Writing a simple symbolic computation system using R (Part 2/4)
This post is very old. Many things may be wrong due to things that happened since then, or because I did not have a good understanding of what I was writing about.
This post was originally written in portuguese.
Today, I’m going to show how we can extend the little language we built in the previous post, enabling us to define new functions from existing ones using sums, products, and compositions.
As a starting point, it might be useful to get the code as finished on the last post. It’s available here.
Defining sums and products
The +
and *
operators are generic functions. This means that we can specify how they should behave when applied to arguments having a class we defined. In our case, we can define methods for these operators when applied to arguments of the symbolic
class. This allows us to manipulate our functions as naturally as we manipulate vectors.

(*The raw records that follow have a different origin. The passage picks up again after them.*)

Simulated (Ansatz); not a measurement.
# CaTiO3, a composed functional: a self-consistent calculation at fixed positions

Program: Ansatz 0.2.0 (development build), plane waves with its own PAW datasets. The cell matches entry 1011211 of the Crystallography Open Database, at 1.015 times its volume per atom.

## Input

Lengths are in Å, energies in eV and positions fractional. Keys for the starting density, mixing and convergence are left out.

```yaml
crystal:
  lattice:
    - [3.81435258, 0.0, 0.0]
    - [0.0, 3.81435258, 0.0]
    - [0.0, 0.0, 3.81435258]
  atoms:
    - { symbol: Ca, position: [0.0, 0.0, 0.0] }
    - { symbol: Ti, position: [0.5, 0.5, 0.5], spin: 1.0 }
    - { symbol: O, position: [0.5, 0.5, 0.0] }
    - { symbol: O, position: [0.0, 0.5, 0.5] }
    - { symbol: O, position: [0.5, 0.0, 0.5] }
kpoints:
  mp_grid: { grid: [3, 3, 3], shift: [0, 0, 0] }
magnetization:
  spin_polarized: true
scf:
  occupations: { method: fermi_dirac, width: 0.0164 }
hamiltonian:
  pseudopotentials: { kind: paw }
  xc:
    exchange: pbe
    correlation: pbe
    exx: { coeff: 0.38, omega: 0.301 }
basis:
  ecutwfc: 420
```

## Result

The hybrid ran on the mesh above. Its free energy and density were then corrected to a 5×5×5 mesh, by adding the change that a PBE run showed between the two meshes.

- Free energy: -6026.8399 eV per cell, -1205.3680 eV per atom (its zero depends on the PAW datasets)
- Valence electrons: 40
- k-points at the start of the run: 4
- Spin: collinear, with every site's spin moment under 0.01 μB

Knowing this, we can define the first draft of our method for adding functions. Also, we can already implement a simplification: when one of the operands is null, we return the other operand. It’s also easy to implement a convenience: when one of the operands is a numerical value, we convert it to a symbolic
function. This way we can avoid unnecessary calls to Const()
.
# I added the is_symbolic(x) check on is_{type}() function to avoid errors in
# the case the object isn't even symbolic
is_nullf = function(x) is_symbolic(x) && x%@%"type" == "null" # etc
`+.symbolic` = function(f, g) {
# we check the size of the vector because there's no intuitive idea of how
# they should be handled when they're not scalars
if (is.numeric(f) && length(f) == 1)
return(Const(f) + g)
if (is.numeric(g) && length(g) == 1)
return(f + Const(g))
if (is_nullf(f))
return(g)
if (is_nullf(g))
return(f)
symbolic(
f = function(x) f(x) + g(x),
repr = glue("{f} + {g}"),
df = D(f) + D(g),
type = "sum",
params = list(f, g)
)
}
Mono(1, 2) + Mono(1, 1)
#> x -> 1*x^2 + 1*x^1
D(Mono(1, 2) + Mono(1, 1))
#> x -> 2*x^1 + 1
Mono(1, 2) + Log + 4
#> x -> 1*x^2 + log(x) + 4
D(Mono(1, 2) + Log + 4)
#> x -> 2*x^1 + 1*x^-1
Mono(1, 2) + 0
#> x -> 1*x^2
3 + Mono(1, 1)
#> x -> 3 + 1*x^1
0 + Mono(1, 2)
#> x -> 1*x^2
Notice that we define the sum of functions and its derivative in a very natural manner. It’s almost a mathematical definition :)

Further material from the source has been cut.